正文
记住十一月五日 火药,背叛和阴谋!
Good morning. Remember, remember the fifth of November. Gunpowder, treason, and plot.
In the nineteenth century the English religious imagination was kept in balance the by the celebration of two annual festivals. On 30 January, the feast of Charles I, king and martyr, people rejoiced that England never became narrowly Protestant. Today, on 5 November, the day of Guy Fawkes’ foiled gunpowder plot, people gave thanks that England was never overrun by Roman Catholics. This was the Anglican balance: to emerge from 150 years of religious conflict with a compromise that avoided the extremes on both sides.
Today, the celebration of 30 January is rare; and the festivities around 5 November have blended with the trick-or-treat traditions of Hallowe’en. The truth is, the British have largely succeeded in domesticating Catholicism and privatising Protestantism so they both appear equally harmless. Unfortunately that doesn’t mean religious antagonism and bigotry have disappeared.
For too long, people of faith have found it hard to do two things simultaneously. They’ve struggled to hold religious convictions deeply, and yet, at the same time, to recognise the right of others to believe differently. The 1605 gunpowder plot was all about holding religious convictions deeply, to the point of blowing up Parliament and seizing political power. But it abides as an example of profound intolerance to those who believe differently – an intolerance that frequently led to the ghastly spectacle of people going to war for the sake of religion. Such travesties gave religion a bad name from which it’s never fully recovered.

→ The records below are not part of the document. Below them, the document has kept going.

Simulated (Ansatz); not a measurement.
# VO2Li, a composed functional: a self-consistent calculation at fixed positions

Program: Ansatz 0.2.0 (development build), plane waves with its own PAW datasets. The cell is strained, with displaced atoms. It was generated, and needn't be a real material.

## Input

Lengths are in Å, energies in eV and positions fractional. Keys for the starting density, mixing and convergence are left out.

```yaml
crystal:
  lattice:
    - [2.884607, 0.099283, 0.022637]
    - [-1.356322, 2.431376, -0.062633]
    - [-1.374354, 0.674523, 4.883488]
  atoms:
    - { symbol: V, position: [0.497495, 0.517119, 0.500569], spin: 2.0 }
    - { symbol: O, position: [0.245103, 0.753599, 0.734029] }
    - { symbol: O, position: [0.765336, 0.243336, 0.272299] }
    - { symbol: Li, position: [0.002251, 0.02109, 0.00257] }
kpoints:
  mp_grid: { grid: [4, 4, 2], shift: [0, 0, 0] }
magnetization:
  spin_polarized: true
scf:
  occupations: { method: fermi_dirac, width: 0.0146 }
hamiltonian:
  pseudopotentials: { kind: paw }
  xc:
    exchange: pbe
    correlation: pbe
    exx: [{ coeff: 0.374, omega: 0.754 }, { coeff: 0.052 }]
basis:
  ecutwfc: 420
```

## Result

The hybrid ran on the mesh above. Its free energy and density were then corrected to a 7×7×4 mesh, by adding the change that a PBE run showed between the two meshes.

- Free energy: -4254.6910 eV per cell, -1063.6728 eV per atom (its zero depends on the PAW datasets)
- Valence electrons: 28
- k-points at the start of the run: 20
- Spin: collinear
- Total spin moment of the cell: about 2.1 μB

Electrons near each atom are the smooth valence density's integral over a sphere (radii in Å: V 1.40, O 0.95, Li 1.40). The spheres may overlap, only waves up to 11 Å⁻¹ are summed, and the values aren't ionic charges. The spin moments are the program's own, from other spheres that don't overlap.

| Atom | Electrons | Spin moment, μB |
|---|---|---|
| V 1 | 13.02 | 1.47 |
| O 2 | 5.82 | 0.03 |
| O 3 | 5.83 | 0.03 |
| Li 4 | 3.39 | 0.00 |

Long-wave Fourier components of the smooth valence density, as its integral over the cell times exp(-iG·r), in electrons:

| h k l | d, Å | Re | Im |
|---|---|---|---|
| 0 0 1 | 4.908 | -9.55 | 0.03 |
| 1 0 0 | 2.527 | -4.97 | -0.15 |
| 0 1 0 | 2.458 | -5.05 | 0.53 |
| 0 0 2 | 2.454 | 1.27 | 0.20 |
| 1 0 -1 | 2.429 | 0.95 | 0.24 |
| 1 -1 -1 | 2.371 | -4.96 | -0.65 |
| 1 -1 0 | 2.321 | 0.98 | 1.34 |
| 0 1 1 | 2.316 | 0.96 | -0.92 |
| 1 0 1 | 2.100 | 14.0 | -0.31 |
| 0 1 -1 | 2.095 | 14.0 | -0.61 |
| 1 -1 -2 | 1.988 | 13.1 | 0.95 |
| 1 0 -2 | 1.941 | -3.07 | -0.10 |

Today people of faith in this country are generally better than their forebears at recognising the right of others to believe differently. We applaud individual rights and freedoms. The trouble is, we’ve rather lost the appetite for profound religious convictions. As a result our culture finds it easy to talk about instrumental goods, about the right to work, to be left alone, to be treated decently, to be given a chance in life; but we find it hard to speak publicly about ultimate goods, about our true nature and destiny, about truth, purpose and meaning. Religion’s role in the public square is to stimulate this conversation – but it can’t insist on having the last word.
In one place in the gospels Jesus says, ‘If you’re not with me, you’re against me.’ In another place he says ‘If you’re not against me, you’re with me.’ It’s a paradox that expresses the same balance. If people of faith want respect they have to allow others to believe differently or not at all, and learn from, not blow up, the stranger. Looking to God and cherishing your neighbour shouldn’t be opposites. The challenge is to be equally proficient at both.